It makes Shaw one of the most magnetic characters at the GIANTS.
He can often be seen lunching in the club café with one or two younger players.
“They could be joking around or he could be offering some serious wisdom about the choices they might make in life,” GIANTS coach Leon Cameron observed.
It often is the latter. Cameron estimates that about once a month he will come to learn of a deep and meaningful chat that a GIANTS player has had with Shaw that has led to some sort of positive change, on or off the ground.
Given how many young footballers there have been at the club over the journey, there has been lots of coffees, lots of meals and lots of conversations.
“We got a very good player six years ago,” Cameron said. “But also a very good person.”
Heath Shaw is chaired from the ground after his 250th game
The GIANTS jumped at the opportunity to grab Shaw at the end of 2013.
Cameron was just starting out as senior coach, having been Kevin Sheedy’s senior assistant for 12 months.
The GIANTS had just been left waiting at the altar by Lance Franklin and, while Shaw was no Franklin, he did offer a unique skill set.
“It was a once-in-five-years opportunity,” Cameron said. “You can always find a midfielder, but a great 183cm defender with speed like that is really hard to find.
“Finding a player who sits comfortably in that zero-to-30m zone deep in defence, a place where others, let’s be honest, are shitting themselves, it’s something he’s done his entire life. We sold a good story.”
Shaw needed the change after 173 games with Collingwood.
His family is Collingwood royalty. Father Ray played 146 games for the club and was the losing Grand Final captain in 1979 and 1980.
Uncle Tony played 313 games, was the 1990 premiership captain and later coached the club. Uncle Neville played there as well.
Older brother Rhyce was a teammate, while first cousin Brayden was selected in the same draft.
He thrived under Mick Malthouse, his first senior coach. Malthouse had that rare gift of indulging free spirits such as Shaw, Ben Johnson, Dane Swan, Alan Didak, Dale Thomas and Dayne Beams, while getting their complete buy-in.
“Very good at getting the best out of people in different ways,” is Shaw’s glowing assessment.
Heath Shaw and his father Ray after Heath and the Magpies won the 2010 Grand Final Replay
With Nathan Buckley as coach, things were a bit more rigid and the tensions between them were all too often played out in public.
Shaw saw how Rhyce’s move to the Swans had paid dividends and decided a move to Sydney, albeit in different colours and a few kilometres west, was the sea change he needed as well.
So there is no regret at not being a career Magpie.
“The best thing was for me to get away,” he said.
“It was a rejuvenation, the opportunity to prove people wrong, some stubbornness and the opportunity as well.
“I have got to be part of the story of the GIANTS and in my first few years here we broke a lot of records and made a lot of history.”
Given that 2014 was the year the GIANTS started to come good, history was made more weeks than not.

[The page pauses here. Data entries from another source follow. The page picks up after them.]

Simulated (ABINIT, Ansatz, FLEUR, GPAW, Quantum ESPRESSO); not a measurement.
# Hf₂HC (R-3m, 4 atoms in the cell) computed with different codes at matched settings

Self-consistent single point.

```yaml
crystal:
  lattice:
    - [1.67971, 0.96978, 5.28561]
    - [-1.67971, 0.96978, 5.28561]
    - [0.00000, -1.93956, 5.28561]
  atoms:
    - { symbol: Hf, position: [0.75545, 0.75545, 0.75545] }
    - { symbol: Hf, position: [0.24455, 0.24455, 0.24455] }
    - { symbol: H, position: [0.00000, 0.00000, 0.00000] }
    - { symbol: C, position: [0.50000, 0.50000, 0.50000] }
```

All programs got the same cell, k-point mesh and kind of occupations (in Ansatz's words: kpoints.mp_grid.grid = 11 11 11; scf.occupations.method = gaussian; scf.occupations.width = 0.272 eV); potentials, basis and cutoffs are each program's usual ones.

First wins against clubs and at different venues as well as first finals.
With success comes expectations, and they have been dashed as well.
“I’ve been part of history and that can never be changed,” Shaw said.
Heath Shaw with his father and Collingwood great Ray when Heath was presented his AFL Life Membership earlier this year
Despite the passage of time, Shaw’s affection for Collingwood and his particular group of teammates hasn’t diminished one bit.
“The best thing about our group and our friendship group, no matter what, if we went out on the weekend and perhaps partied a bit hard, we always turned up on the Monday and we trained really hard,” he said.
“We were very competitive about winning and getting the best out of ourselves and that has stood us in good stead over a long period of time.”
That group made an enormous contribution to the flag in 2010 and the near miss the following season.
They ingrained a belief in Shaw that his way of approaching the game can work to great effect and he hasn’t changed much since moving north.
“The latter part of my career, it has been about my routine,” he said.
“It’s not the same, it’s unique and tailored for me, but it gets me prepared to play each weekend and that’s the most important thing in footy.”
It would likely make a sports scientist blanch, but instead of staying off his feet the day after a game, Shaw goes for a 3km run.
Rather than challenge him on it, Cameron lets him be.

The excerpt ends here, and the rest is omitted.